By Molly Surazhsky
Anaeis Ohanian’s (Art BFA 16) solo exhibit 6007, which was on view in D301 Gallery from Nov. 30-Dec. 12, imagined a museum exhibit organized by the government of a fictional city called Apponoastos focusing on a tribe (that they hate) called the Wahashms. We interviewed the artist about the installation and her version of the future.
24700: Congratulations on your solo show. Could you talk a little bit about the title of your show? What does it mean?
Anaeis Ohanian: The title 6007 represents the year that all of the artifacts, which I’ve fabricated and displayed in this show, are dated to.
24700: Could you describe what it is you’re creating with this exhibition?
AO: So this exhibition is a museum based in the year 8087, which is displaying artifacts from a traditional burial of the Wahashms tribe [that takes place in the year 6007]. This tribe ran away from Apponoastos because [the city] was very materialistic and consumerist to the point that the city’s towers were made of brand new objects, and the inhabitants, with the exception of the Wahashms, loved this environment. Thus, the Wahashms ran away from Apponoastos to Death Valley! So a lot of things in this exhibition are inspired by Death Valley. This exhibition is about the government of Apponoastos, which has been chasing the Wahashms and hunting them down for 2,000 years because they disagree with the beliefs of the Wahashms, who didn’t fall under the brainwashed umbrella of society. The Wahashms are a very utopic society and tribe, whereas Apponoastos is dystopic. On one of their crusades, Apponoastos found one of the Wahashms’ tribal burial grounds and so this exhibition displays the found burial artifacts.

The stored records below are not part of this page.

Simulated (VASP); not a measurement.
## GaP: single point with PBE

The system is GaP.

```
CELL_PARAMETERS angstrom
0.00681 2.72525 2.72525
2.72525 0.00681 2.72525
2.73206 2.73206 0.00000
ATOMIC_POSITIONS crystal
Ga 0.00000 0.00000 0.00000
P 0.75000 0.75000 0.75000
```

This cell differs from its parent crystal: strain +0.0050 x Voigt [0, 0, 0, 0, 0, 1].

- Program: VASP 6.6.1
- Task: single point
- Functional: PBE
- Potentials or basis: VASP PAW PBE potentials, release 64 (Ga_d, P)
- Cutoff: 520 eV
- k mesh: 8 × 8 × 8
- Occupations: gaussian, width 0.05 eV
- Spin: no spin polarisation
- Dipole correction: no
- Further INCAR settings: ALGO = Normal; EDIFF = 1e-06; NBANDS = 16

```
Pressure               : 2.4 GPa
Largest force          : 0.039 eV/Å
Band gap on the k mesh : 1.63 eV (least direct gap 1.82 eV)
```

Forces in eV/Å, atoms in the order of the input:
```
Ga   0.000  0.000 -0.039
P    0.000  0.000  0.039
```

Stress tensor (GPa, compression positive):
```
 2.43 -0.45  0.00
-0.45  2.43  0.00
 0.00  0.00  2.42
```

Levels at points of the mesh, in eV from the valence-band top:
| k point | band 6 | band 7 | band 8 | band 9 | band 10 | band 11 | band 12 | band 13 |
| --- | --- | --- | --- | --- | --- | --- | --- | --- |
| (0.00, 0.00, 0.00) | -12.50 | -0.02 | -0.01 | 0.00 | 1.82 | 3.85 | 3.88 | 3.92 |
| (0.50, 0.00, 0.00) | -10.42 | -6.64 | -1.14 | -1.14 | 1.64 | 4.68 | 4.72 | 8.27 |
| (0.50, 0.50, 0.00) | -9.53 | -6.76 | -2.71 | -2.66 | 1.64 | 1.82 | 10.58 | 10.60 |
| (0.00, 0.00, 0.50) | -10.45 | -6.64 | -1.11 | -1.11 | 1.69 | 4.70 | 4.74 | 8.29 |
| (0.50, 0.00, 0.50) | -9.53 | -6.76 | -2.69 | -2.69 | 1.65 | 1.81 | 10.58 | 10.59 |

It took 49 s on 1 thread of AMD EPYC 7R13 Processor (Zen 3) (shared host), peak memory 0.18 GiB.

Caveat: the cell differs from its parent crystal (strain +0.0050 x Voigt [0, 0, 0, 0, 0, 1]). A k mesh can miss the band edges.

24700: Talk a little bit about what informed you in creating this series?
AO: I do a lot of channeling and switching through dimensions. This channeling stems from my belief that all of time and all of space and every dimension occur at the same exact time. At least that’s what I’m really thinking about right now, and so through channeling I’m able to access those different slots in time. So what I do is meditate and try to channel and, eventually, it will just naturally come to me and I will find myself in the future with the Wahashms tribe. There I get access to new ideas and what object or artifacts to create.
24700: So in bringing together this exhibition, you kind of take on the role of curator, and blur the lines between artist and curator. What kind of process takes place in that role?
AO: Doing that was bizarre because I really had to take myself out of myself. I had to be constantly putting myself into different positions. For example, now I’m an artist, then I’m the curator, then a city member, and then a tribe member. And to top it all off, I had to be able to bring it all into reality.
To make this exhibition convey the reality of a city called Apponoastos, which is hunting a tribe, I really had to think about the function of a museum in the year 8087. And so in the future, museums would be used as a form of manipulation and mass media targeting. That was something I had to take into consideration when writing the ‘museum’ wall labels. It was a very difficult task because I love the Wahashms tribe so much, and although I love Apponoastos as well, it was hard to talk negatively about the Wahashms. Keeping that in mind, I like to think that manipulation begins with admiration and that is something I wanted to leave hints of in the displays of their artifacts. In curating this show, I had to become a government of the future.
24700: What kind of artifacts did you create and would you share some of your personal favorites?
AO: Some of the artifacts have beliefs attached to them from the tribe and almost all of them have a specific function as well as an aesthetic one. My favorite piece is a blue sculptural piece (Untitled), because it’s the only unknown object that the city of Apponoastos hasn’t been able to decipher. I love the rocks (Untitled) as well because they portray a reality, which could potentially happen in our very near future. The process of combining dystopic human habits and nonorganic materials, such as plastic with earth is beautiful.
24700: Could you talk about the materials you used and why you chose them?
AO: A lot of the materials are found objects, sourced from thrift stores or treasure hunting. More specifically, I use sand from the Mojave Desert for the rocks (Untitled). Many of the artifacts I fabricate are inspired by Death Valley and I even went there to experience it myself, which I then conveyed through natural colors found in Death Valley.
24700: What do you hope your audience will take away through the experience of your exhibition, 6007?
AO: My goal is to bring the imaginary state into reality and thus, it becomes a happening. This is all a happening. The minute you walk through those doors, this is real and it has occurred. And through that experience I hope to break the ideas of truth and what truth is and what truth could be. I don’t really believe that there is a truth, but I also believe everything is true at the same time. I think everything happens and nothing happens at the same time.
Molly Surazhsky is an undergraduate student in CalArts’ School of Art.